December 17, 2012

Bloomberg: Obama’s Corporate Tax Plan Could Be Fairer, Simpler

media mention

(Original Post)

By the Editors Feb 22, 2012 7:30 PM ET

President Barack Obama’s corporate- tax framework, unveiled Wednesday, recognizes that the U.S. tax code desperately needs a spring cleaning. There are too many loopholes, deductions, subsidies, allowances and special rules.

The 35 percent statutory rate is also too high, especially because most companies have figured out how not to pay it, and most countries have dropped their rates below the U.S.’s.

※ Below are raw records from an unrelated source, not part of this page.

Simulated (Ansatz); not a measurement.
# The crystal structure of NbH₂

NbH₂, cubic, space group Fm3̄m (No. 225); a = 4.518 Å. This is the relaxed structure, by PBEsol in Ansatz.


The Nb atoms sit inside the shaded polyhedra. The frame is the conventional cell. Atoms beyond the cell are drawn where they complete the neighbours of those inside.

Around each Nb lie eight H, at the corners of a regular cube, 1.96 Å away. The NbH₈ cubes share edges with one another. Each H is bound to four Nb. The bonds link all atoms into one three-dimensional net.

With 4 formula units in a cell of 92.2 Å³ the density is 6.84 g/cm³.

We agree it’s time to lower the marginal rate, conceivably to 25 percent — lower than Obama’s proposed 28 percent — which is about where it stood after the last tax reform 25 years ago. Obama’s proposal goes a long way toward streamlining the code and broadening the base of tax-paying corporations, but it contains some obvious flaws and comes up short in a few areas. Luckily, there’s time to fix it.

It was 1986 when the U.S. tax system got a thorough going- over in President Ronald Reagan’s second term. In the quarter century since, Congress has been unable to resist adding new breaks and loopholes, and then having to raise rates to prevent a hemorrhaging of revenue. As a share of gross domestic product, corporate taxes now make up a mere 1.16 percent, versus more than 4 percent in 1960, according to a study released in November by Citizens for Tax Justice, a small, left-wing think tank.

Reagan created a commission in 1984 to examine the tax code after Citizens for Tax Justice noted then that many large companies were paying little or no taxes. Reagan wanted to get the subject off the table until after that year’s elections, but two years later, tax reform ended up passing.
Same Dynamic

The same dynamic may be happening again. It’s a presidential election year, and Obama’s framework is meant to get the subject off the table until after November. Citizens for Tax Justice has even come out with another report concluding that corporations again are avoiding paying taxes.

The nonprofit group, along with the Institute on Taxation and Economic Policy, looked at 280 of the biggest and most profitable U.S. companies. A quarter of them paid less than 10 percent in taxes over the three years 2008 to 2010. Thirty companies, including such familiar names as Boeing Co., Verizon Communications Inc. and Wells Fargo & Co., paid little or no taxes in at least one of the three years.

Only about a quarter of the companies studied paid close to the official 35 percent rate. The average annual tax rate for all 280 was 18.5 percent over the three years, barely half the official rate, yet they reported almost $1.4 trillion in pretax profits. (The U.S. Treasury estimates the effective U.S. marginal tax rate at 29.2 percent for all corporations.)

To address this, Obama’s blueprint, while light on details, includes several approaches we endorse. It would discourage outsourcing by imposing a minimum tax on overseas profits (sadly, without saying what the minimum would be) and eliminating breaks for moving operations abroad. The current system, in which companies can defer income taxes on foreign profits until they are repatriated, unfairly rewards companies for leaving the U.S. and robs it of revenue.

The president’s plan would also eliminate many unwarranted preferences, such as oil and gas subsidies, breaks for corporate aircraft and accounting gimmicks that allow companies to artificially lower reported earnings. Most important, it does not increase the bloated federal budget deficit.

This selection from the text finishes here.